Bodega La Azul counts as the smallest winery in Mendoza. A family business with small artisan production and a high quality range, the family had already owned the property for years when the Uco Valley was primarily fields. At that time, the region was known for its fruit – apples, pears, strawberries, peaches and cherries – and the family, originally from Lebanon, was one of the biggest fruit producers in the area. Michaele’s grandfather wanted to divide up his land amongst his four sons. In order to avoid arguments, he took a jar with different colour papers in it, and the sons were awarded the land that corresponded with their colour paper. 

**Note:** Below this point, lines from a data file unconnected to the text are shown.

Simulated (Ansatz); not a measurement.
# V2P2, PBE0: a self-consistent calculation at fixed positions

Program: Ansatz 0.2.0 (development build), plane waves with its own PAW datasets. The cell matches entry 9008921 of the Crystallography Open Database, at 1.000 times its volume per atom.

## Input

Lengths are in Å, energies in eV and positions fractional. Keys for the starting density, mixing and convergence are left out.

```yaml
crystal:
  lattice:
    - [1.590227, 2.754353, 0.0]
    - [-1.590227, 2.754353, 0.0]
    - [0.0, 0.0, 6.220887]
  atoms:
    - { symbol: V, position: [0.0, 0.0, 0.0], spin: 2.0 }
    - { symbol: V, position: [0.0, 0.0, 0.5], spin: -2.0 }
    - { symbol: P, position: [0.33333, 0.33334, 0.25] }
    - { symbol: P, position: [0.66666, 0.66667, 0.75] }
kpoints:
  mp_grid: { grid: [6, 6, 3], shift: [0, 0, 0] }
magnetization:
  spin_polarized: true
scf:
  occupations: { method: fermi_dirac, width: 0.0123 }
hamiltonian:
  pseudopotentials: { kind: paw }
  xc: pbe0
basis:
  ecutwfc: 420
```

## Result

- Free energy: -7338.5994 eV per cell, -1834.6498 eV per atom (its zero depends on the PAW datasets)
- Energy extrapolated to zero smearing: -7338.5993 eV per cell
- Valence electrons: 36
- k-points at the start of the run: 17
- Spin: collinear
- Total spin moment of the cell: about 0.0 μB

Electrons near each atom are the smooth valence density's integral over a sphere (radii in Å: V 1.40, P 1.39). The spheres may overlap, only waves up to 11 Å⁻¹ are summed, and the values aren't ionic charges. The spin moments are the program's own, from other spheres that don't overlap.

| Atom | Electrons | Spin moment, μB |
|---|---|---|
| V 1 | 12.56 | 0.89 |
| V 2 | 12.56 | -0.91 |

Alessandro, Michaele’s father, drew the blue one. His wife, Shirley, came up with the idea of planting vines and building a winery, just for them. They decided to call the winery ‘La Azul’ in deference to the blue slip of paper. They began by producing wines only for the family, just as the country was returning to democracy. At a time when mostly bulk wines were produced in Argentina, they decided to produce better quality wines and took advice from French agronomists and winemakers; Michel Rolland managed their first vinification. One of the first boutique wineries in the area, they did no marketing, but quickly became known for the quality of their wines. However, they didn’t want to expand, just stay the same as they were. They even have an Italian basket press which they still use to press all their wine.

Bodega La Azul

Their annual production, of which about 50% is exported, is just 70,000 litres of Malbec, Cabernet Sauvignon, Sauvignon Blanc and two types of sparkling wine – they make the base wine but the second fermentation is carried out by another company. The sparkling is exclusive to the winery and restaurant; only 1200 bottles of Extra Brut and Brut Rosé are produced. Interestingly, they also craft bright, fruity Malbec and Cabernet Sauvignon varietals which have seen no oak at all, so the freshness and purity of the fruit can really shine through. These are bottled and sold young and full of ripe, crunchy fruit. In keeping with the blue theme, the young varietals are closed with blue synthetic corks, whereas the top reserve wines are closed with natural cork.

Michaele’s grandfather was also a poet, and the labels on these varietals feature a poem, a love letter, written by him to his wife whom he’d left behind in Argentina while on a trip to Spain in 1957. 

The area here is very special, as there are no pre-Andes, just flat land and then, immediately, the mountains. Michaele pointed out the pool, which all properties around here have, a kind of reservoir for the water received when you have the right of water from the system. You are not entitled to water every day, especially in summer. The winery, born in 2003, stares at swathes of vines, some more than 50 years old and some new plantings, with the snow-capped Andes in the background. This land, 1200m above sea level is called Agua Amarga in Tupungato. 

La Azul

Down a track to the rear of the winery is the idyllic hotel, Finca La Azul, run by Shirley, the creator of the winery. She has a degree in sustainable agriculture, so everything at the hotel is eco and recyclable, and, as Shirley points out, it was all built with Argentine money.

Shirley said she explained to her sons that the land doesn’t belong to anyone; it’s for the next generations. ‘We are blessed with the land and climate; I don’t get involved with politics.’